Adding to a flurry of other announcements regarding British Prime Minister David Cameron’s major military budget cuts, the British military is said to be planning a withdrawal of its remaining 20,000 troops from Germany in 2020, some 75 years after they got there.
Britain occupied the northwestern portion of Germany in the wake of World War 2, up to the Danish border and including the cities of Hamburg and Lübeck. Much of the land had been a possession of the British monarchy as the Kingdom of Hanover, though the union of the two lands ended in 1837 when King William IV died with no male heir. Hanover, unlike Britain, operated under salic primogeniture, so the Hanoverian crown fell to his brother, the Duke of Cumberland, while the British crown went to Queen Victoria.
After the WW2 occupation, Britain folded its territory into West Germany (along with US and French possessions), but kept a major military presence in the region under the name British Army of the Rhine through the Cold War. When the Cold War ended and Germany reunified, the troop numbers were reduced and the force renamed to British Forces Germany.
But this too is on the chopping block, with Cameron saying that roughly half the 20,000-strong force should be out by 2015, with the rest coming by 2020, 75 years after the troops arrived.
75 years is a long time for the troops to be there, and truthfully there has been little logical reason for keeping them in Germany, beyond the history of having been there so long. A strategic review found “no operational requirement” for the troops to be there, and the onerous costs were no longer acceptable at a time when the British government is struggling to make ends meet on all fronts. So far the cuts will not effect British troops in Cyprus or the Falkland Islands.
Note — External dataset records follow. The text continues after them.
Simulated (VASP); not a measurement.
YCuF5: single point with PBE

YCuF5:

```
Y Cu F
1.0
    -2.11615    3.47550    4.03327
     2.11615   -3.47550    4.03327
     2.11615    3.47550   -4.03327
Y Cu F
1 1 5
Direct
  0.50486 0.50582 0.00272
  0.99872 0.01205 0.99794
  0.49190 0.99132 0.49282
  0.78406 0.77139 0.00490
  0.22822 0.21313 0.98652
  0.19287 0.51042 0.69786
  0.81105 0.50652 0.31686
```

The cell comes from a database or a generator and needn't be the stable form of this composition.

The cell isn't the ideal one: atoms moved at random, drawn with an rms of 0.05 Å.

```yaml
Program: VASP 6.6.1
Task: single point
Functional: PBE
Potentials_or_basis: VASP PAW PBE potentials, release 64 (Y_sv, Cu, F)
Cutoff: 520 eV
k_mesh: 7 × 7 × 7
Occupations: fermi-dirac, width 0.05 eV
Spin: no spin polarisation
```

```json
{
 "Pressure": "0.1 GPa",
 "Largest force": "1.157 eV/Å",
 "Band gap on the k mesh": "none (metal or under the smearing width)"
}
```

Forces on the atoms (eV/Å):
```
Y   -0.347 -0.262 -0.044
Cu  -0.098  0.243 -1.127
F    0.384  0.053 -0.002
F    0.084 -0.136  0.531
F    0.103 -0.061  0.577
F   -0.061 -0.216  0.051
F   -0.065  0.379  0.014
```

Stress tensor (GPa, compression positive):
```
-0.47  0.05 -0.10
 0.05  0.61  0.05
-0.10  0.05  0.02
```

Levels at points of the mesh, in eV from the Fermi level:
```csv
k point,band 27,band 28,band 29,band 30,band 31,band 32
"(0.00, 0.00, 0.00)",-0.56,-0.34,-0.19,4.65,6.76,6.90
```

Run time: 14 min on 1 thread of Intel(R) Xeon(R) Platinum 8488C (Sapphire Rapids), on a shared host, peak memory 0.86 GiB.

So a mere thirty years after the collapse of the USSR (the only possible threat) the troops are coming home. Amazing! Note how the reason is due to money, not logic. The same thing and for the same reason will eventually happen to American troops there too. As the U.S. economy collapses something's gotta give…
About damn time! Now if only Uncle Sam would wake up and smell the coffee and do the same.
The really big question is: When is the U.S. going to pull its occupation troops out of Germany. Answer: NEVER!
It's not part of America's plan for the world to withdraw from any country. It wants army boots on the ground in every country in the world and is well advanced in this objective.
Americans feel safer if their soldiers are based everywhere. Makes it easier to get a drone launched or a fighter jet scrambled. I mean the world is filled with enemies who hate America, they tell us, so constant vigilance is required.
Of course, with only 300 million people, keeping the world under control is not an easy task.
A few nukes will keep them quiet!
http://www.dangerouscreation.com
Friendly occupation comes to an end, will tearful Germans throw flowers on departing troops and their implements used to occupy them?
This is almost funny. We seem to be stuck psychologically in WWII, Hollywood's all-time favorite war, the war that will never die. In fact I was watching some comedians ad-lib just recently and one guy was told that he was to act like a German and immediately he starts with the 'Seig heil' and thrusting his arm out in the Nazi salute. Man, that was 65 years ago. Can't we let that dog die ? It's really not funny anymore. There are more nazis in Israel and America than you will ever find anywhere in the world and they don't have German accents.
"There are more nazis in Israel and America than you will ever find anywhere in the world and they don't have German accents." So true! And, in America's case, you will find them in the banking, corporate, academic, political (both major parties) and military ruling elite.
What on earth are these soldiers doing there? Just spending taxpayers money, and party. And what on earth does it take to pull them home, so that it needs to be stretched till 2020? What an abject nonsense. But it is a proof that governmental dinosaurs never die, they just get renamed.
Germany must be several hundred thousand miles away from England, that is why it will take 10 years for them to get back from that far outpost. Yea, that's the ticket!
Thane Eichenauer
I bet British government will change it's mind under immense pressure from their masters in Washginton.
It's astonishing how these military missions persist. It's as if the Italians were still sending Roman Legions to man Hadrian's Wall.